"How to Scout Opponents in Battlegrounds and Use What You See"
Meta note: scouting principles are evergreen — what to look for stays the same across patches.
Scouting — checking other players' boards between turns — is one of the most underused skills in Battlegrounds. The information is right there, free, and most players barely glance at it. Knowing what to look for and how to act on it lets you position correctly, tailor your build, and avoid nasty surprises. Here's how to scout like a strong player.
Why scouting matters
You can usually look at the other players' boards (and who you're likely to fight). That information answers the two questions that decide your turn: how strong do I need to be, and what threats must my board and positioning answer? Playing blind means guessing; scouting means knowing.
What to look for
When you scout, scan for these in priority order:
- Overall board strength. Is this opponent way ahead, even, or behind you? This tells you whether you're fighting for survival or in good shape.
- Poison / Venomous. A poison minion means you can't rely on a single big carry — adjust your build and positioning.
- Divine Shields. Lots of shields means you need enough attacks to pop them before your heavy hitters land.
- Cleave attackers. A big cleaver means don't clump your fragile minions adjacent to each other.
- Their likely first attacker and biggest threat. Position to absorb or answer it.
- Their comp and scaling trajectory. Are they out-scaling you for the late game?
Act on what you see
Scouting is only useful if you change something:
- Position against the specific threat. Saw poison? Protect or back up your carry, and put a Divine Shield on it if you can. Saw cleave? Spread out.
- Decide push vs. play safe. If the opponent you'll likely face is much stronger, you may play to survive rather than greed. If they're weak, you can afford to greed a level.
- Tailor your build for the lobby's threats, especially late, when you should build to beat the strongest remaining board, not the average one.
Scout the whole lobby, not just your next fight
Even when you can't be sure who you'll face, scanning all the boards tells you:
- Who's the lobby threat you'll eventually need to beat for first.
- Which tribes are contested (lots of players on the same tribe means a drained pool — pivot).
- Who's low and about to die, which can inform whether you just need to survive a round to climb a placement.
Common scouting mistakes
- Not scouting at all and getting surprised by poison or a huge board.
- Scouting but not adjusting — looking without changing your position or plan.
- Only looking at your next opponent and ignoring the lobby's biggest threat.

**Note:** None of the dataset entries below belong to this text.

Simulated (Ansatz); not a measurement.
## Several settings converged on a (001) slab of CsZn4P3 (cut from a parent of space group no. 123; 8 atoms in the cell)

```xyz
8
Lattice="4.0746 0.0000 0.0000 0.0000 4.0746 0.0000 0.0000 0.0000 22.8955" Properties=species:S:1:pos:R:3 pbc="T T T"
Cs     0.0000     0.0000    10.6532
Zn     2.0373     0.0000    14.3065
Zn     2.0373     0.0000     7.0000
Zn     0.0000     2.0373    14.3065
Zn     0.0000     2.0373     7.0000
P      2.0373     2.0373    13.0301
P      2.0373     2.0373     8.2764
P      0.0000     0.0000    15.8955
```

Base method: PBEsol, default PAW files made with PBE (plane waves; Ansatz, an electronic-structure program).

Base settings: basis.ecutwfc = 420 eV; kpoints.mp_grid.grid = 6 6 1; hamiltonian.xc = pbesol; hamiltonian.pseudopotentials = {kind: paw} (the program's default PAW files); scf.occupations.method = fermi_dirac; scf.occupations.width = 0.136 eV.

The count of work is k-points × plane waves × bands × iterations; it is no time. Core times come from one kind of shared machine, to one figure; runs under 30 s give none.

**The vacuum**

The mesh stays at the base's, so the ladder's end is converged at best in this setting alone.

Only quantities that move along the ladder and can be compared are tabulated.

- Forgetting to re-scout late, when boards change fast and the final 1v1 looms.
Takeaway
Scouting turns free information into wins. Check board strength, poison, Divine Shields, and cleave; position and build to answer the specific threats you see; and read the whole lobby for the player you'll ultimately have to beat. Don't just glance — scout with intent and adjust every turn, and you'll stop losing to surprises everyone else walked right into.